Beginning of the end of militancy? | Pakistan Today

Beginning of the end of militancy?

About time we dealt with our Frankenstein

 

 

The war was never going to be easy. And terrorists were going to react sooner or later. The blowback of operation Zarb-e-Azb has now started. In less than a week, two provincial capitals have come under attack. Earlier this week, a bomb blast in Peshawar carried out by the Tehreek-e-Taliban Pakistan (TTP) as “revenge for the ongoing military operation” claimed four lives. Two days later, an attack in Karachi left two dead and seven injured.

The army is moving forward successfully as Zarb-e-Azb continues and militants suffer heavy losses. There now are just a few pockets of terrorists remaining in the peripheral region and the major part of North Waziristan agency has now been cleared. It is likely that the whole of NW will be cleared very soon. But the task of completely eliminating the behemoth of militancy will actually goes far beyond just Waziristan.
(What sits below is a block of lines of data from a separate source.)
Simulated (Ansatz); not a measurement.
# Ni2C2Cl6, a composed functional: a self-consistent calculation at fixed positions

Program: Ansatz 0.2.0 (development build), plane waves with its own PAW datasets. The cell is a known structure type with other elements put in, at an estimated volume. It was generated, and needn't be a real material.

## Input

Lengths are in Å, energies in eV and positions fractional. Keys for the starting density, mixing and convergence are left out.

Although tribal regions and KPK are being freed of terrorism through military operations, rising militancy in Baluchistan, Southern Punjab and even some areas of Sindh is largely left unchecked. Militant groups operating there are not always officially associated with TTP, but indeed pose as serious a threat. Operating in plain sight, these groups have been able to carry out their extremist activities for too long without any direct challenge from the state. However, the statements from the army and civilian leadership at the start of operation suggested that this time a wipe-out-all approach might be adopted.

The support of civilian governments and especially military establishment to some of these militant groups will have to be reversed before terrorists of all hues and colours are eliminated

But the support of civilian governments and especially military establishment to some of these militant groups will have to be reversed before terrorists of all hues and colours are eliminated. The success of the Afghan jihad was a game changer of many sorts. Among other things, it led the army to believe that if the mujahideen could defeat the might soviet empire, they could certainly help tackle the Indians too. Hence, as it is now widely acknowledged, many of these groups were maintained as potential tools for proxy wars in the region. At the same time, our huge role in creating and nurturing the mujahideen for the Afghan jihad cannot be discounted either. However, it is only after these militant elements started attacking us that we came to realise what Frankenstein monsters we had been creating.

For an all-out end to the menace of militancy, each and every militant group will have to be eliminated without any sort of discrimination of good or bad. Although the state establishment has always been reluctant to give up certain groups that help fight proxy wars across borders, that policy now truly seems to be changing.

Recently, in a talk at Lahore University of Management Science, DG ISPR General Asim Bajwa said, “There will be no discrimination in fighting the terrorists” and “the army realises that it has to end this menace of militancy once and for all”. Commenting on the involvement of state institutions in perpetuation of certain militant groups, Bajwa said “the Afghan jihad was almost a global policy adopted by all the countries of one bloc”, however he denied that any such groups are presently supported by the military establishment, saying “It is a misperception and propaganda that we abet any sort of militant groups”.

Recently, in a talk at Lahore University of Management Science, DG ISPR General Asim Bajwa said, “There will be no discrimination in fighting the terrorists” and “the army realises that it has to end this menace of militancy once and for all”

However, Hassan Askari Rizvi, a senior political analyst, believes that it was state policy to support certain militant proxies and that policy now seems to be changing.

“The army appears serious in not differentiating between militants as it has taken action against all kind of militant groups in North Waziristan”, he said while talking to Pakistan Today.

He also said that a major task will still have to be taken care of after the completion of operation Zarb-e-Azb. “After the completion of Zarb-e-Azb, groups based in Punjab and Baluchistan will have to be taken care of”.

However, he said that in these areas, military operations are not a viable option and it is the provincial governments and civilian law enforcement agencies that will have to take up the major portion of the task.

The success of North Waziristan operation can be a big step forward but it cannot ensure complete elimination of militancy in Pakistan. The extremist apparatus has been allowed to operate and grow for so long that it now poses a huge threat to the state and citizens. The policy of relying on militants for our ‘dirty work’ has backfired. Many believe that the idea of maintaining strategic depth in Afghanistan is obsolete as well now.

It is about time that both our civilian leadership and military hierarchy move on from the policies of twentieth century in the true sense and take the militant elements head-on. The NWA operation is only the beginning of the end of militancy; a more uphill task will have to be completed after that. The sooner we do that, the better for the security of this country and its people.